By chance, I recently happened to meet a fellow San Diegan, Paul Franke, who has in his garage a collection of 22,000 license plates. Of course, I was interested in seeing that, and he was kind enough to invite me over and spend an afternoon showing it to me.
I hadn't realized how popular license plate collecting is. The Automobile License Plate Collectors Association
has almost 3000 members, and it holds an annual national convention, as well as smaller regional ones. But even within this large community of collectors, Paul's collection of 22,000 plates is very impressive.
Guinness lists the largest collection of license plates in the world
as being that of Péter and Tamás Kenyeres who have 11,345 plates. Seeing that, I wondered if Paul actually had the true world record. But no, he assures me that Guinness is wrong. While his collection is undeniably large, he doubts it's even the biggest in San Diego County, and this BBC article
indicates there's a collector in Florida with over 50,000 plates.
Paul stores his license plates thematically. Along one wall (above left) he has boxes of plates arranged by state. (He long ago acquired plates from every state.) On another wall (above right) he has boxes of plates with more random themes. For instance, he has a box of error plates. Can you spot the errors in the examples below?
(scroll to the bottom of this post for the answers)

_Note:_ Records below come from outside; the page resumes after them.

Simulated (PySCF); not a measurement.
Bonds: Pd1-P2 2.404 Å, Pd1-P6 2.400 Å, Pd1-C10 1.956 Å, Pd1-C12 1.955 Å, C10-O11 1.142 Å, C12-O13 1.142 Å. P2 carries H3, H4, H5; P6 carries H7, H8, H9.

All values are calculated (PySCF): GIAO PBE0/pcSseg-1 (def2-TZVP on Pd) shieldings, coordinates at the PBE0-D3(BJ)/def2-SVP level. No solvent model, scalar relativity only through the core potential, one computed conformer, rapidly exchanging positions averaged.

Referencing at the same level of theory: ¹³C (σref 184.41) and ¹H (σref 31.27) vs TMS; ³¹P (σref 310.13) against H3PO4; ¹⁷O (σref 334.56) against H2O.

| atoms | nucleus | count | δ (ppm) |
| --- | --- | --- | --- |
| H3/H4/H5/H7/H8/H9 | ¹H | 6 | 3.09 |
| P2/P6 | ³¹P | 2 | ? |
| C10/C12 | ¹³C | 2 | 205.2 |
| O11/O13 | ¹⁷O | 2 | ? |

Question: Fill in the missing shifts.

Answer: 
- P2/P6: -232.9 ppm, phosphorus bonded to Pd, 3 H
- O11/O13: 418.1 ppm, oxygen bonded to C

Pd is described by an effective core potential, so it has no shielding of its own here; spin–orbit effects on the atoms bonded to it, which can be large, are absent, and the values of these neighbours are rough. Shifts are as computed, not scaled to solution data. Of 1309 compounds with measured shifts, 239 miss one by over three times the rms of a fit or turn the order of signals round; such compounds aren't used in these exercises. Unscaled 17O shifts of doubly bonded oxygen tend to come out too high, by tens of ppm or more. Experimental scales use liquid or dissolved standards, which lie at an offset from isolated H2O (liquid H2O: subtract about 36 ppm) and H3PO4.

Some of the more offbeat themes he has include:
(it's actually amazing these made it past the censors at the DMV, since they're quite puritanical):
Paul occasionally goes to the plate conventions, and when he does he usually puts together a display board to show off a part of his collection. Both of the boards below won prizes. This first one features more 8s (strings of them).
While this second one shows sets of matching plates from different states. Pause to consider how difficult it must be to find these matches. In order to recognize a match, when he's out searching through junkyards or antique stores, Paul has to remember all the plates he has back at home, which he admitted that he is, indeed, able to do. I asked if he has a computer database of his collection. But no, it's all in his head.
Paul is now 69 and he's been collecting plates for, essentially, his entire life. In fact, he still has the very first plate he ever owned, which hung on his tricycle when he was 4.
Below is Paul at the age of 17, back in 1967, with his first car. He still has the plate from it.
If you ask him what his oldest plate is, this is what he shows you:
(Though, if I recall, the actual oldest plate he owns is a California plate dating back to around 1905.)
One of his favorite plates is his "ICE HOLE" plate (bottom left), which was a vanity plate that he personally ordered from the DMV while he was working as a driver for an ice company. He says the DMV initially resisted giving it to him, since it sounded too much like A** Hole, but he convinced them that it was work-related. Later, he found a matching plate from Alaska.
He has so many plates, that he was even able to put together a greeting for me:
Answers to the error plates: (top left) upside-down M; (top right) upside-down S; (bottom-left) upside-down W; (bottom-right) upside-down 8.